Breillat is a filmmaker with whom I don’t always agree but who always leaves me with something to think about. The Last Mistress is no exception and is perhaps all the more successful for the ways in which Breillat restrains herself. The screenplay is well-written, although the story is somewhat slow in the middle, and it's refreshing to see a costume drama that's about more than just pretty clothes and pretty settings. The result is a thoughtful and engaging film that makes its point without hammering it into your head.

Thursday, June 11, 2009

I'd like to thank God, my agent...

... and, of course, the lovely Lambs who voted for me. Many thanks, whoever you may be. I believe my thoughts can be best expressed by The Kids In The Hall:

Tuesday, June 9, 2009

Review: My Life In Ruins (2009)


Director: Donald Petrie
Starring: Nia Vardalos, Richard Dreyfuss

Do you hear that sound? It’s the tired gears of this plot grinding away, begging to be put out of their misery. I can’t remember the last time I saw a film where the plot machinery was so clearly visible and where everyone involved seemed to be proceeding with a “let’s just get this over with” attitude. I wasn’t even expecting that much from this, just light, fluffy summer entertainment but I find it difficult to be entertained by things that never aspire to more than the lowest common denominator. The closest this film gets to wit is having a character named Poopy Kakas, who has a nephew named Doody Kakas. Har.

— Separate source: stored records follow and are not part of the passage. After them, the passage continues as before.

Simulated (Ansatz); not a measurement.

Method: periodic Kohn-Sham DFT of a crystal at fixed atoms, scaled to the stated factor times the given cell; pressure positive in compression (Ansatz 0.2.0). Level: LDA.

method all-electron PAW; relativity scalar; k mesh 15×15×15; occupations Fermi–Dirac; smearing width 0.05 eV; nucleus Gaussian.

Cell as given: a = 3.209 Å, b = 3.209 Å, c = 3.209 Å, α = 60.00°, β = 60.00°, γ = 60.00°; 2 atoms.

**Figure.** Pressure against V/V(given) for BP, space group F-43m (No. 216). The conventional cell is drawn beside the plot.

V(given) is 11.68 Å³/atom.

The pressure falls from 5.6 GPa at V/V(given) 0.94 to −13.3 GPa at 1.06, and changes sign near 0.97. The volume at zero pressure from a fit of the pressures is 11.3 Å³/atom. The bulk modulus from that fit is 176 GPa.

Many years ago, I was counted amongst those who succumbed to the charms of a minor phenomenon known as My Big Fat Greek Wedding. That film, written by and starring Nia Vardalos, an unlikely leading lady to be sure, was charming and funny even if some of its brush strokes were a bit broad. Whatever it lacked in finesse it made up for in heart, and its success was due in no small part to Vardalos’ very relatable persona. Vardalos is still pretty relatable (albeit considerably leaner than in the previous film), but that presents something of a problem here. Because her screen persona is easy to identify with, you end up feeling bad for her because she’s stuck with this material, which seems to have gone straight from first draft to screen without any buffing and polishing in between.

Vardalos is Georgia, a history professor who has lost her university position and is now making ends meets as a tour guide in Greece. Her tours aren’t fun in that she refuses to go to beaches and insists on getting into the actual history of the area in a very detailed way when all the tourists want to do is head to the gift shop. Because she isn’t a crowd pleaser she gets stuck with the bad bus, the bad driver and the bad group, while her rival gets the good bus, the good driver and the group made up of “polite Canadians.” Having spent all my life around Canadians, I have to tell you that if I were on vacation I think I’d rather spend it with the drunk, unintelligible Australians in Georgia’s Group B.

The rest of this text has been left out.